Prospect of Geithner at Treasury buoys markets. Will it last?
An auto bailout, a second stimulus package, and foreclosure help are on hold as Washington awaits the new administration.
Larry Downing/Reuters/File
Washington
At a time when the US economy is as fragile as it has been in a generation, Washington may have entered a hazardous interregnum, as the Bush administration’s ability to drive policy quickly ebbs while real power for Barack Obama remains months away.
In a move to calm the volatile stock markets, the president-elect is expected to announce his economic team on Monday. Mr. Obama's pick for Treasury secretary – apparently Timothy Geithner, president of the New York Federal Reserve Bank, according to news reports – will play a key role in directing federal efforts to rescue the economy.
US markets surged on the news that Mr. Geithner would be tapped, with the Dow Jones Industrial Average climbing 6.5 percent to close at 8046.42 on Friday.
The move, however reassuring to Wall Street in the short term, does little to change the lack of forward movement in Washington.
It’s now all but certain there won’t be any new government stimulus package until after Inauguration Day, for instance. A bailout for the auto companies? Maybe. And Secretary of the Treasury Henry Paulson says he’s going to sit on the remaining half of the $700 billion financial rescue package, saving it for the incoming Obama administration.
Meanwhile, stocks have plunged since Election Day, notwithstanding Friday's rebound. Unemployment forecasts are up. Wall Street is wringing its hands – and looking to the nation’s capital.
On Friday, for instance, Goldman Sachs lowered its prediction for economic growth in the current quarter from a 3.5 percent contraction of gross domestic product to a 5 percent decline.
“Although persistent downside surprises are a major driver of the current-quarter adjustment, the main reason for the downgrade to our forecast is the policy impasse that has developed in Washington and the tightening in financial conditions it has provoked,” wrote Goldman economists in their Friday "GS Skinny."
As evidence of the capital’s curious state, which combines frenetic movement with lack of forward progress, look at what happened this week with the auto-industry bailout. Or what didn’t happen, rather, as the effort collapsed amidst Democratic infighting.

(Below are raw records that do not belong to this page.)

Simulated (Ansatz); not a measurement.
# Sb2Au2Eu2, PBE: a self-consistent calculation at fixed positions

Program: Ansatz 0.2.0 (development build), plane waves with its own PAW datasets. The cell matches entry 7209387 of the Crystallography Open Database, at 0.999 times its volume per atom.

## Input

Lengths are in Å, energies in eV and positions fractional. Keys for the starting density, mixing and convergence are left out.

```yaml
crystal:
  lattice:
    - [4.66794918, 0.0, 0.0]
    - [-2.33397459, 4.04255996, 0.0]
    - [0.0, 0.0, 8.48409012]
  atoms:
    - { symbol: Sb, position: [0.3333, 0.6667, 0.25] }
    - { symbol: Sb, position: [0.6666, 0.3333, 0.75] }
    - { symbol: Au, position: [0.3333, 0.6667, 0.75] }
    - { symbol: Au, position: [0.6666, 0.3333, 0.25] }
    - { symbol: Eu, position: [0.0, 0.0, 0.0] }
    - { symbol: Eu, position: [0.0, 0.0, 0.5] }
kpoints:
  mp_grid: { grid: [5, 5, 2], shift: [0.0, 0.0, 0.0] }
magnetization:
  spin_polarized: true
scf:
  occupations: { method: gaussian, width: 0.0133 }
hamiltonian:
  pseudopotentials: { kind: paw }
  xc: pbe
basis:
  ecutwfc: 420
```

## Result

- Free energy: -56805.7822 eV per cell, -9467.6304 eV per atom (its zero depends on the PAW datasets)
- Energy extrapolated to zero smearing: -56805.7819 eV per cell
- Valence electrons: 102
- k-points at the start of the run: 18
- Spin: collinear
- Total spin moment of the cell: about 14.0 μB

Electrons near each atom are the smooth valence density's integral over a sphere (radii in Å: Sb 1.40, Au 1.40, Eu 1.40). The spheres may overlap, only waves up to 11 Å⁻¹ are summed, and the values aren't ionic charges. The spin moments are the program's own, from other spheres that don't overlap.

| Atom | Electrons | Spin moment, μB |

One proposal, backed by auto state Democrats, some congressional Republicans, and the Bush administration, called for auto firms to get cash via eased restrictions on an already-passed $25 billion program meant to fund fuel-efficient cars.
But the Democratic leadership wants to save that money for green purposes. House Speaker Nancy Pelosi and Senate Majority Leader Harry Reid pushed instead for a Big Three bailout from other funds – perhaps the Treasury’s $700 billion Troubled Asset Relief Program (TARP).
Now Speaker Pelosi and Senator Reid have told the Big Three to come back to Congress in early December with more specifics about how they might spend taxpayer money. But Detroit burned through $18 billion in cash last quarter, and GM and Chrysler have warned that they could collapse within weeks.
For its part, the White House sharply criticized the Democrats for letting the issue linger while they go home for Thanksgiving on congressional recess.
“It is appalling that Congress decided to leave town without addressing a problem that they themselves said needed to be addressed,” White House press secretary Dana Perino said on Friday.
At a House hearing on Nov. 18, Secretary Paulson was pummeled by Democrats for resisting efforts to use TARP funds for the auto companies or for a broad mortgage-guarantee program.
But Paulson clearly does not see TARP as everyone’s pot of gold at the end of the rainbow. It is, he said, all about the banks – or the nation’s financial system, more generally.
“I’ve answered this a couple of times. I’ll answer it again. And I think it is very, very important to stay with the purpose of the TARP, because this is all about protecting the financial system, avoiding collapse, and recovery,” said Paulson.
Washington will eventually approve some sort of financial stimulus. The probability is growing that the package will exceed $200 billion, note Goldman Sachs economists.
But the timing and magnitude of that remain unclear – beyond the fact that it will probably wait until after Obama's Jan. 20 inauguration.
As for a stimulus helping the economy, “at the moment, any significant impact seems unlikely until [the second quarter of 2009] at the earliest,” Goldman concludes.
– AP material was used in this story.